Listen… the pressure is real. AI isn’t coming; it’s already in your threat models, your logs, your board questions and collaboration platforms—Teams, Slack, Zoom—are now where identity battles start, not where they end. This isn’t a “watch the trend” moment. It’s a “change how you operate” mandate. Stop reacting. The only sustainable position is to put identity at the control plane and run it with discipline. If you do, you set the tempo. If you don’t, attackers and auditors will.

Table of Contents

Let’s Talk Discipline

Let’s talk about something identity leaders don’t say out loud enough: your IAM program is not a tool—it’s an operating model. And right now, many of you are running a 2025 program on 2009 processes and wondering why it feels slow, brittle, and unconvincing in front of the board..

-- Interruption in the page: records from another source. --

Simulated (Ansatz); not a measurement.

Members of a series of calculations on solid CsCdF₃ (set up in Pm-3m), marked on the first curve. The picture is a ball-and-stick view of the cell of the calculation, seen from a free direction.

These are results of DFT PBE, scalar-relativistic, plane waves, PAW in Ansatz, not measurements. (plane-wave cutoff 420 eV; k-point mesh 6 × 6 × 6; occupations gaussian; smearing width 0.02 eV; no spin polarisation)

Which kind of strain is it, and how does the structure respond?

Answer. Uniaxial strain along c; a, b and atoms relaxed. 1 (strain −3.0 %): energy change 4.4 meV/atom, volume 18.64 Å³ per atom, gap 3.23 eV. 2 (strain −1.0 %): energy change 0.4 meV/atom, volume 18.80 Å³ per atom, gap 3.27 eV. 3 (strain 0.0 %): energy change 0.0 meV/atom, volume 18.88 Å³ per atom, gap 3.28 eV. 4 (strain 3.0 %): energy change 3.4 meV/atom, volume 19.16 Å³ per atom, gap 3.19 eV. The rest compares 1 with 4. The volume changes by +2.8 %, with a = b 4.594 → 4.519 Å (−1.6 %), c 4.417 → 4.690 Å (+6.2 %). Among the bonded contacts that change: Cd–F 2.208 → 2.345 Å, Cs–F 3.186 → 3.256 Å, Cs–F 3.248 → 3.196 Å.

Why now matters: the market is shifting under your feet—AI-native risk scoring is landing in mainstream stacks; collaboration suites are treated like high-value applications; auditors are expanding scope into lateral movement paths you’ve never documented. If your processes can’t ingest new signals, automate decisions, and prove control effectiveness, you will lose time, money, and credibility.

Leadership here is simple, not easy: clarity, prioritization, disciplined delivery. Pick the few identity journeys that carry the most risk and rebuild them for speed and auditability.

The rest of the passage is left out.